We are looking for a three-digit number that meets the following conditions:

- The third digit is the product of the first two digits
- None of the three digits is a prime
- The number sought is not divisible by any of the numbers 3 to 9

## Solution

We are looking for a three-digit number \(x\), that consists of the digits \(a, b, c\). It follows that:

\[100\leq 100a+10b+c<1000\]

Since the third digit is the product of the first two digits, it follows:

\[c = ab < 10\]

Also, let none of the three digits be a prime, so:

\[a,b,c\notin \{2,3,5,7\}\Leftrightarrow a,b,c\in \{0,1,4,6,8,9\}\]

If the number \(x\) shall not be divisible by 5 it follows the last digit \(c\) is not zero or five. Since five is already excluded by the prime rule, we have \(c\neq 0\). Because \(100\leq x<1000\) follows that \(a\) is not zero and from \(c=ab\) follows that \(b\neq 0\). This means \(x\) does not have any zero digits.

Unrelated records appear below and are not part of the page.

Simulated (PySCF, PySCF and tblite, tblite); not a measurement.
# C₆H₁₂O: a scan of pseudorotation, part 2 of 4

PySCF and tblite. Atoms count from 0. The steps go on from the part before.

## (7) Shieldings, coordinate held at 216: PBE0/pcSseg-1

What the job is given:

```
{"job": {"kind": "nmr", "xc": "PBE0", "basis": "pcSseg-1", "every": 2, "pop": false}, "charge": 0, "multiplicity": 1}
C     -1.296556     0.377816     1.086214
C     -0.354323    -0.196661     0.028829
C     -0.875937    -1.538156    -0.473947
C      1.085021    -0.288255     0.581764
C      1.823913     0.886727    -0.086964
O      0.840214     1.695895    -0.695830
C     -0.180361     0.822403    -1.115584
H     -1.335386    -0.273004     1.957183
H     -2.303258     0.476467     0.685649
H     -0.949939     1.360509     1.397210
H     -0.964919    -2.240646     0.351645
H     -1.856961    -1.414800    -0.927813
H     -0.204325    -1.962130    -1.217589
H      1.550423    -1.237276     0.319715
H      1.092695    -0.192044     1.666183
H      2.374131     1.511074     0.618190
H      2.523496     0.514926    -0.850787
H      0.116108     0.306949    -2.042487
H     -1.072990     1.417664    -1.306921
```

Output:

The product of the first two digits \(a\) and \(b\) combined with all remaining digits \(\{1,4,6,8,9\}\) shows that \(c<10\) is only possible if \(a=1\) or \(b=1\). The final number \(x=100a + 10b + ab\) can therefore only have the following format: \(100 + 11b\) or \(101a+10\).

Possible solutions are therefore \(x\in\{111, 144, 166, 188, 199, 414, 616, 818, 919\}\).

If we test this set of possible solutions against the given divisibility restrictions, we find the solution to be \(x\in\{166, 199, 818, 919\}\).